Teachers Mutual Bank has become one of the first authorised deposit-taking institutions (ADIs) to implement a single customer view of its account holders, as part of a mandate from Australia's national financial services regulator.
Under changes to the Australian Prudential Regulation Authority's financial claims scheme (FCS) announced in 2012, ADIs were to produce a single customer view aggregating the accounts held by individual customers by January 2014, to protect depositors in the event of an ADI becoming insolvent. iTnews understands a number of the larger banks have received extensions for the requirement.
Teachers Mutual Bank, which supports 160,000 members comprising teachers and their families with savings accounts, loans and similar retail banking services, took the opportunity to run the SCV implementation alongside a core banking system upgrade and a data warehousing project.
CIO David Chapman told iTnews he had identified the need to develop a centralised data warehouse upon his appointment to the institution, which coincided with the announcement of the new APRA regulations.
"Every department had their own data mart and were conducting their own ETL [extract, transform and load] queries against that. In order to drive us to a single enterprise data model, I corralled the analysts into one team," Chapman said.
A newly published SQL based data model supports the data warehouse solution, which also formed the basis of the new single-customer view.
Chapman also seized the opportunity to upgrade the bank’s ASP-based core banking solution to Ultradata’s latest .NET based Ultracs solution.

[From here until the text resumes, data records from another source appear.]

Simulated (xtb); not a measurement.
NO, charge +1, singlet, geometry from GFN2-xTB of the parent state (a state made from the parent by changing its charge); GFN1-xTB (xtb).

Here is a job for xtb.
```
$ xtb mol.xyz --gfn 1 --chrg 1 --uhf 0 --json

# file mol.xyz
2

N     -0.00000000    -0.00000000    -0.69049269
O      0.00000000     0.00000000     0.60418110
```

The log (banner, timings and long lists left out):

After collating the data into the new warehousing solution, Chapman discovered that the mutual bank would need to undertake a manual process to ensure data integrity.
He tasked six members of the company's frontline call centre with calling the bank's members to confirm their details, in what he admitted was a labour-intensive task.
"Because we are a mutual our customer base recognises our calls as service focused, rather than sales calls," Chapman said.
"Our members were happy to help us with the data cleansing and allowed us to clarify whether similar looking records were for different or the same customer."
Chapman and his team are now focusing their attention on choosing a tool which would analyse and query the data in the warehouse.
“We want to conduct ‘what if’ scenarios and twist and question the data so we can provide improved services to our member base.”